Going electric is a big step for automakers and buyers

Chris Teague

Chris Teague

going electric
Going electric will take massive shifts in how companies design, build, and sell cars, and an even bigger shift in buyer perception.

The automotive world is going electric, like it or not. Nearly every major automaker has plans to shift most or all of new vehicle production to electrics by the end of the decade, and some governments are on board. Our partner Robin Warner spoke with General Motors CEO Mary Barra on this topic. GM plans to only sell EVs by 2035, making its commitment the strongest among America’s Big Three automakers. Your Test Driver spoke with Sam Fiorani, Vice President of Global Vehicle Forecasting at AutoForecast Solutions, to get another view on the road to electrification. Barra and Fiorani agreed on some points but took different opinions on others.

Building great new EVs isn’t enough

Barra told Warner that she believes GM’s great products will continue generating strong demand. “I think it’s going to feed on itself because we have early adopters,” she said. The Silverado EV is sold out for the first model year, and GM is already hard at work advertising new Ultium-based EVs years before they hit the streets. Barra believes that once given some time behind the wheel, people will realize how good the EV driving experience can be.



Fiorani noted that automakers need to foster a special perception among buyers to go along with a great product. He notes that image is as important as the vehicles, using Tesla as a great example of how a company can build dominance by first building a personality. Whether that has continued to be a positive thing today is up for debate, but there’s no denying Tesla’s omnipresence in the electric vehicle market. 

going electric

Buyers need an EV education

Automakers may also have blind spots when it comes to customer adoption, said Fiorani. Not all buyers are ready to jump to electric, and several factors could play into increasing their comfort level. He noted that people would be more likely to accept EVs when they realize it’s closer to switching from a landline to a smartphone than to an entirely new driving experience. Buyers must recognize that they’re getting something instead of giving it up. 

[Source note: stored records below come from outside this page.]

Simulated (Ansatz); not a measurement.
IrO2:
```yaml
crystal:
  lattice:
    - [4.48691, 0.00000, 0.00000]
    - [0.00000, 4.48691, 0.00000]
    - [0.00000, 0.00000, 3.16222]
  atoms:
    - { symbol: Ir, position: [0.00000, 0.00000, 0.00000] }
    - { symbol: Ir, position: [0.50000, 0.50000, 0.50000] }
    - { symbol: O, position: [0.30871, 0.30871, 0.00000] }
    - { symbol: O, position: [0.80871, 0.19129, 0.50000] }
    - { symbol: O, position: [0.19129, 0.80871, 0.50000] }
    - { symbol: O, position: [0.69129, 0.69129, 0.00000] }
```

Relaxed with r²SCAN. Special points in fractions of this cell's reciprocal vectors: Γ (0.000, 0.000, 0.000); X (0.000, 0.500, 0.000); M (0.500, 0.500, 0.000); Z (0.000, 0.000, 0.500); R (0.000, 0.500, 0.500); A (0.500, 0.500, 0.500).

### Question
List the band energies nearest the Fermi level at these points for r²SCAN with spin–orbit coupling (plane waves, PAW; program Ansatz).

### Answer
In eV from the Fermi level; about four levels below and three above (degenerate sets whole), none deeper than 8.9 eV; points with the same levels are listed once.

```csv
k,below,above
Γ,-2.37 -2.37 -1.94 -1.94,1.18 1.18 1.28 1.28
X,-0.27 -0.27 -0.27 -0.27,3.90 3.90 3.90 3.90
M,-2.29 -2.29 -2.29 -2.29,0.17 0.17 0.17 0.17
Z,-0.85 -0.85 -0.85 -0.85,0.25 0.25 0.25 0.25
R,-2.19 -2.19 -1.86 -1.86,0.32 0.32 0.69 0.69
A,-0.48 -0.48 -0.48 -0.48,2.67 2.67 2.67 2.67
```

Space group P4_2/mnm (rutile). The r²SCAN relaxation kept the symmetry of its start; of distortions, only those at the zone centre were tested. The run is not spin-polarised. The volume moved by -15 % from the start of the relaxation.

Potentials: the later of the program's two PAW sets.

Buyers sometimes quote range anxiety or lack of charging infrastructure as barriers to shopping for EVs, and Barra recognizes that hurdle. GM is working with private industry and the government to build out a stronger, more comprehensive charging network. The automaker recently announced a plan to install chargers at hundreds of dealers across the country, potentially expanding charging access deep into areas that had none before. 

Fiorani believes that we’re seeing strong adoption for some new models due to name recognition, such as the Mustang Mach-E and Hummer, but notes that models like the Nissan Leaf and Chevy Bolt haven’t seen the same popularity out of the gate. At the same time, he notes that automakers should have focused on core U.S. markets, like pickups and SUVs, instead of small cars. It’s worth noting that most new EVs coming out now follow his advice. 

2023 Nissan Leaf

The Inflation Reduction Act won’t help every automaker

Building products close to where they’re being sold is smart on multiple levels, but the new Inflation Reduction Act (IRA) makes it vital for automakers hoping to take advantage of EV tax credits. The IRA requires final assembly in North America, leading some European and Asian automakers to invest in American manufacturing facilities. 

In addition to causing headaches for international companies, the IRA has led to a mad scramble to build EVs here. As Fiorani points out, however, only large automakers can take full advantage of the situation due to the costs and time it takes to ramp up new production. The IRA is set to expire in 2032, so an unlimited timeline isn’t available.

Gas cars won’t disappear after 2030

General Motors has stated that it will not sell gas vehicles after 2035, but some companies have taken a softer approach after realizing gas engines still play a significant role in sales and growth. Ford will continue making gas and diesel engines for the foreseeable future, as its Super Duty trucks and Mustang sports car remain popular options. BMW will continue building gas engines as it notes strong demand for internal combustion. 

None of that is to say that EV development should slow or that we should cling to gas engines like they’re enthusiasts’ last hope. As Barra said, people (including diehard gearheads) will eventually realize that switching to EVs brings more benefits than downsides. Instant torque and the ability to scorch the tires in a family crossover should be enough to convince anyone, but there will be holdouts for years to come. 

going electric

Frequently Asked Questions

Are all cars going to be electric soon?

Not quite. As you’ve seen here and on the roads in your area, gas vehicles aren’t going anywhere. People still want and buy them, and there are still plenty of use cases in which they are a better choice. It’s more likely that we’ll see gas and electric choices across various segments and vehicle types that allow buyers to choose. Besides, it’s not like gas vehicles are going to disappear overnight. There will still be gas stations and vehicle servicing deep into the future.

How long do EVs last?

Electric vehicle batteries can last up to 200,000 miles or more, depending on how they’re cared for. Automakers also offer longer warranties and coverage to prevent costly replacement bills, taking much of the fear out of high-mileage EV ownership. That said, batteries tend to degrade over time and with use, so the impressive range numbers a vehicle showed when new might not be as impressive after several years of service.

Does cold weather affect EVs?

Cold temperatures can lower the range and slow charging, but many EVs come with thermal management systems that help maintain a consistent temperature during use. That can help prevent excess battery draw and improve charging times, but only when the vehicle is in use. 

Do I need a home EV charger?

If you have the ability to install a charger at home, it will drastically improve your quality of life and make EV ownership much less stressful. Hunting for public charging or waiting for that one spot at your office to open up isn’t much fun, and it can leave you without a charge if you’re in a hurry.